Months ago when Roger Stone told me the title of his 2016 presidential campaign book, “The Making of the President 2016,” I immediately asked if Teddy White’s heirs had copyrighted that famous title. (For those unfamiliar, in 1961 Theodore White broke political ground with his best-selling insider campaign book, “The Making of the President 1960.” White’s success prompted him to write a series with the same name for the presidential campaigns of 1964, 1968 and 1972.)
In response to my question, Roger said that the iconic title was “not copyrighted.” Then I complimented him on the marketing savvy of selecting himself to be Teddy White’s successor.
Stone’s “The Making of the President 2016: How Donald Trump Orchestrated a Revolution” was released on Jan. 31.
Fast-paced Amazon pre-sales are not surprising considering that for over forty years the author has been at one time or another a close friend and confidant, employee, chief political adviser, outside adviser, political bomb-thrower, and behind-the-scenes man to the newly minted president of the United States, Donald J. Trump.

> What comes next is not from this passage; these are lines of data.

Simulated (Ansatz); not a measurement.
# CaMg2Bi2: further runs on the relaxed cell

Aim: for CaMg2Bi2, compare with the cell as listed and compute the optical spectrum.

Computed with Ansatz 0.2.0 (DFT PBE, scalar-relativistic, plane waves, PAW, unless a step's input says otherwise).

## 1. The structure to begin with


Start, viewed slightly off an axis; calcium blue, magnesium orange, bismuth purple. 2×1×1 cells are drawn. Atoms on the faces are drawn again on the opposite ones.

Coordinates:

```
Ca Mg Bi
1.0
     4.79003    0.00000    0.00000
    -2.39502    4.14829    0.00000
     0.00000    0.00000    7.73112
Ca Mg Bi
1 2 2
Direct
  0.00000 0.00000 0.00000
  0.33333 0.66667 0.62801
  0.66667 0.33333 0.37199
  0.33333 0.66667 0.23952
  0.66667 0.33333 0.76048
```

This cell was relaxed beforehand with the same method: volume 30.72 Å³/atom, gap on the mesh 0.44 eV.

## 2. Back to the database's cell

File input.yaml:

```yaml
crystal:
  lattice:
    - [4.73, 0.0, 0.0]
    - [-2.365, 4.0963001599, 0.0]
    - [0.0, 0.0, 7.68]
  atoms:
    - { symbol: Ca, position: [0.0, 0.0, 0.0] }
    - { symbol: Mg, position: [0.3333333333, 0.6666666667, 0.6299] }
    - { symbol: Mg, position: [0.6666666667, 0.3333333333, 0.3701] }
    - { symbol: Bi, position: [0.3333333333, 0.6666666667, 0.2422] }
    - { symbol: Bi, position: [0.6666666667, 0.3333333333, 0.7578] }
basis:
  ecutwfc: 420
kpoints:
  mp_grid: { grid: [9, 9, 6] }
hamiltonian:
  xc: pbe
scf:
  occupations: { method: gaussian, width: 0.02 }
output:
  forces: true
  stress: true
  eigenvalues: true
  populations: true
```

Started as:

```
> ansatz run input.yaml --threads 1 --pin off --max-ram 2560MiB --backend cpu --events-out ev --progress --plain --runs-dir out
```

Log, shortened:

Since Stone is an acquaintance of mine, I have conducted several interviews with him – starting with the “Clintons’ War on Women” book interview on Sept. 7, 2015.
In fact, writing this review of Roger’s new book prompted me to go back and read his prescient statements from a Feb. 29, 2016, interview titled, “Why Stone is the Man to Watch in a Trump vs. Clinton Race.” Here is a key sentence that encapsulates why Stone’s book is worth reading:
“Roger proudly told me that he ‘started 2016 with two goals – defeat Hillary Clinton and elect Donald Trump president of the United States.’”
To that I say, “Roger, Mission Accomplished.”
In the same interview, I wrote, “What makes Stone such a tour de force is his ability to impact the campaigns of both candidates.” (I recently discovered this quote appears on the book’s back cover.) In “The Making of the President 2016,” you can read how Stone did exactly that . But, given the extent of Roger’s impact on both campaigns, surprisingly, the book is less about the role of Roger Stone and much more about “how Donald Trump orchestrated a revolution,” the subtitle of the book.
Fortunately for Trump, the seeds of revolution had grown into a bumper crop, and 2016 was harvest time! But, in addition to that crop of angry voters fed up with Washington and ready for drastic change, Trump’s revolution succeeded for reasons perhaps best described using biblical terms: Barack Obama begat Donald Trump. This was especially true since Hillary Clinton was campaigning with no message or vision besides “elect me to ‘Obama’s third term’ because I am a woman.”
Equally important, Trump’s revolution was fueled by his mastery of the new-media environment on which Stone offers expert analysis and was an influential player. Going forward every political candidate and operative must learn to harness the power of new media and social media to their advantage or become their victim.
On that note, Stone ends the book with the following paragraph that, in addition to summarizing Trump’s campaign media strategy, offers insight on how he will operate as president.
Donald Trump loves winning, and he hates losing. He is determined, stubborn, and incredibly smart, and his masterful use of social media has transformed American politics. Trump has figured out that he can speak directly to voters without the filter of the old media. Perhaps he is our last best hope to return to being a nation of winners.
Whether you love or loathe Trump, for political junkies of both parties Stone’s book is an entertaining and informative must-read. Not only does it offer a detailed insight into the “The Making of the President 2016” but also the “making of Roger Stone.” In his 16-page preface, Stone tells the story of how he first met Trump through a Ronald Reagan connection with the infamous mob lawyer Roy Cohn. Stone also writes about how former President Nixon and his wife thought Trump would one day be president.
My favorite and most bizarre paragraph in the entire book is also from Stone’s preface. Roger wrote about a 1989 business meeting with Trump when Stone was a D.C. lobbyist “handling currency transaction rules that his casinos were subject to.”
Stone had requested a New York meeting with Trump, but Trump said he was scheduled to helicopter to Atlantic City with two of his casino executives. Roger convinced Trump to wait for him to arrive from D.C., and Trump obliged. Sadly, that day the helicopter crashed, killing Trump’s two executives.
About this 1989 incident Roger writes:
While Trump may have booked other appointments after mine, I know that his life was spared to save our Republic and restore our economic vitality. This was the point at which I realized that Trump had been put on Earth for this larger purpose. This was the point that I realized he would be president.
Sure, many will shake their heads when they read that paragraph. Moreover, much of the old media will ignore Stone’s book just as they initially ignored Trump’s run for president. However, Roger Stone believes what he wrote, and that is what matters. After all, President Trump’s friend of over 40 years will continue as one of the most controversial political operatives, media personalities and authors on the scene today. And remember, the president of the United States takes his calls.